Obama Refuses to Pick Sides after the US Withdrawal
US president Barack Obama marked the American troop withdrawal from Iraq's cities Tuesday, June 30, with this statement: “It's a part of our strategy to responsibly end the war by removing all American combat brigades from Iraq by next September and all of our troops from Iraq by the end of 2011.
“There are those who will test Iraqi security,” he said. “I'm confident that those forces will fail. The future belongs to those who build, not those who destroy.”
President Obama was obviously aiming for a clear distinction between Iraqi and American security, although the US military in Iraq – from Baghdad headquarters down to the commanders of the 39 rural bases to which the bulk of the 130,000 US troops have withdrawn – see no way to separate the two.
Their redeployment outside the cities is equally ambivalent, DEBKA-Net-Weekly military sources report.
Some have not reached the new facilities; they are manning outposts only 10-15 km from the cities they departed to maintain American military control of road access; others are stationed at potential flashpoint areas between Sunnis, Shiites and Kurds.
The US command has arrayed the forces retired from Iraqi towns for the object of averting likely outbreaks of communal strife in the weeks to come.
Hardly a single American or Iraqi officer believes the 650,000 Iraqi troops now in control are up to maintaining security in Iraq's cities, fighting terrorists and fending off a civil war. It is generally expected that as the clock ticks away for the departure of the last US soldier from Iraq in 2011, all three menaces will advance until they threaten Iraq's unity under the central government in Baghdad.
Partition is not a live debate in the administration
As 2011 draws near, the 39 US bases will find themselves isolated from each other and stranded in the middle of a fiery circle of civilian warfare. Nouri al-Maliki's government may be reduced to ruling only parts of Baghdad.
In view of this dire prospect, Obama has entrusted vice president Joseph Biden with the task of supervising communal and factional reconciliation in Iraq – without however acting as mediator.
“I think he will be involved in working with Shia, Sunni and Kurd to achieve political reconciliation. I would hesitate to use the term 'mediator,' “said White House Press Secretary Robert Gibbs at his Tuesday 30.6 briefing: “somebody who I think can oversee that we are making progress, that our attention and our resources are matched by what we see needs to happen. I think that he's well suited to do that.”

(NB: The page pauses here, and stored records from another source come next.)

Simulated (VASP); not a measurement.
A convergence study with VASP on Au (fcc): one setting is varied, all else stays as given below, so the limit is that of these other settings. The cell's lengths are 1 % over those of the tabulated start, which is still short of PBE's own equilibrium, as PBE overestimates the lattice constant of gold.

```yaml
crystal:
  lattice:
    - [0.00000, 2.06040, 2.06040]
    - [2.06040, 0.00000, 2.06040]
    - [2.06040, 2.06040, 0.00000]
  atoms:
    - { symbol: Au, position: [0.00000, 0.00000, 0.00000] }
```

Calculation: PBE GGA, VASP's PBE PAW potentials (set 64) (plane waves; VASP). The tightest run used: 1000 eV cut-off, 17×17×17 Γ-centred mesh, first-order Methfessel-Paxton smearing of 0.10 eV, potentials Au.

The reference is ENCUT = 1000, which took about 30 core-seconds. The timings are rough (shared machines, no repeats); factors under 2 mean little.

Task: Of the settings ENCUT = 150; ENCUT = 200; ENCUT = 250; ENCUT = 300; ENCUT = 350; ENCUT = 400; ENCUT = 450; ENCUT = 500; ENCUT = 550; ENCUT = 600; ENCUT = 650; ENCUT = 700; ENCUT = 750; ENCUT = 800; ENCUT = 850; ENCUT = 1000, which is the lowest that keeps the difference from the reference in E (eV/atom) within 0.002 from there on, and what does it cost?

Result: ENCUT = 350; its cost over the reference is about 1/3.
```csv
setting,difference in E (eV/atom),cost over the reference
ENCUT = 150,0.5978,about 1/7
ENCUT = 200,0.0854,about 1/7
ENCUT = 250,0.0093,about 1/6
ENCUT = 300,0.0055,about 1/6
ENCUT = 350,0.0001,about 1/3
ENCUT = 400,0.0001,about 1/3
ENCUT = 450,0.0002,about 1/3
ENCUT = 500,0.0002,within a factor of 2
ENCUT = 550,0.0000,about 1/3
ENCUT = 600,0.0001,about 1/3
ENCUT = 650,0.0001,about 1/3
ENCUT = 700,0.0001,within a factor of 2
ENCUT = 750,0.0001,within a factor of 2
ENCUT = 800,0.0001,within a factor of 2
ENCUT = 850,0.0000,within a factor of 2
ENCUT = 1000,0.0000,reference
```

Although the seeds of civil have begun sprouting in different parts of Iraq ahead of the US military exit, Obama has decided in advance not to intervene or take sides.
In his past function as senator, Biden authored a paper which advocated a three-way partition of Iraq on communal lines to pacify the country. The White House spokesman made it clear that the idea of Iraq's partition “is no longer a subject of live debate within the administration.”
But that does not mean it has been removed from the Iraqi vocabulary.